Zucchini and Apricot Muffins
- 250 grams (about 2 cups) whole-wheat pastry flour
- 2 teaspoons baking powder
- 1 teaspoon baking soda
- 2 teaspoons ground cinnamon
- 1 teaspoon freshly grated nutmeg
- 1/4 teaspoon salt
- 75 grams (1/3 cup) canola or sunflower oil
- 180 grams (3 extra-large) eggs
- 75 grams (1/3 cup) raw brown sugar or muscovado sugar
- 50 grams (1/4 cup) milk
- 2 teaspoons vanilla
- 250 grams (1/2 pound) zucchini, grated (about 2 cups)
- 100 grams dried apricots, cut in 1/4-inch dice (about 1/2 cup)
- Preheat the oven to 375 degrees.
- Oil muffin tins.
- The recipe makes about 14 1/2-cup muffins.
- Sift together the flour, baking powder, baking soda, cinnamon, nutmeg and salt.
- In a medium or large bowl, whisk together the oil, eggs, sugar, milk and vanilla.
- Quickly whisk in the sifted dry ingredients.
- Fold in the grated zucchini and the dried apricots.

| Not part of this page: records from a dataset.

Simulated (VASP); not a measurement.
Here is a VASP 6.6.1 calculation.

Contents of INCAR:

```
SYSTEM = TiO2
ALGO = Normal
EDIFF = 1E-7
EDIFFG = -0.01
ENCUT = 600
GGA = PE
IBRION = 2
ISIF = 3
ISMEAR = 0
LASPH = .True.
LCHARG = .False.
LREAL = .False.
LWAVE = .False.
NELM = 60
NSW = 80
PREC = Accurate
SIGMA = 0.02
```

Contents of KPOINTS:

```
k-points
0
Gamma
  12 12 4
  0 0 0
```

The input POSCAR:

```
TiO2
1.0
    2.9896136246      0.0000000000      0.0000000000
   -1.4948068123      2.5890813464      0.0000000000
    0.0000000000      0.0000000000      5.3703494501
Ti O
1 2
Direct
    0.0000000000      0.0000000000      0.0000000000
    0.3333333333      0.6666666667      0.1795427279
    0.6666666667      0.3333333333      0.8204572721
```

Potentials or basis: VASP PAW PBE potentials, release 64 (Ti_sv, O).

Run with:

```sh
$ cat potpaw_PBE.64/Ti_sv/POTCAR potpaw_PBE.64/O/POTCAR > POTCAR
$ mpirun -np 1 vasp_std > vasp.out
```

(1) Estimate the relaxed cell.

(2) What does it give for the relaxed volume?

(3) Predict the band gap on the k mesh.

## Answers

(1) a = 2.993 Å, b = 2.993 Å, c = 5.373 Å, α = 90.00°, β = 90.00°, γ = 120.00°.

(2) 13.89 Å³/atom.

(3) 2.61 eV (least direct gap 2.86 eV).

- Fill muffin tins about 3/4 full.
- Bake 20 to 25 minutes, until the muffins are brown on the edges and a tester comes out clean.
- Remove from the heat and allow to cool for 10 minutes in the tin, then remove from the tins and allow to cool on a rack.
flour, baking powder, baking soda, ground cinnamon, nutmeg, salt, canola, eggs, brown sugar, milk, vanilla, zucchini
Taken from cooking.nytimes.com/recipes/12635 (may not work)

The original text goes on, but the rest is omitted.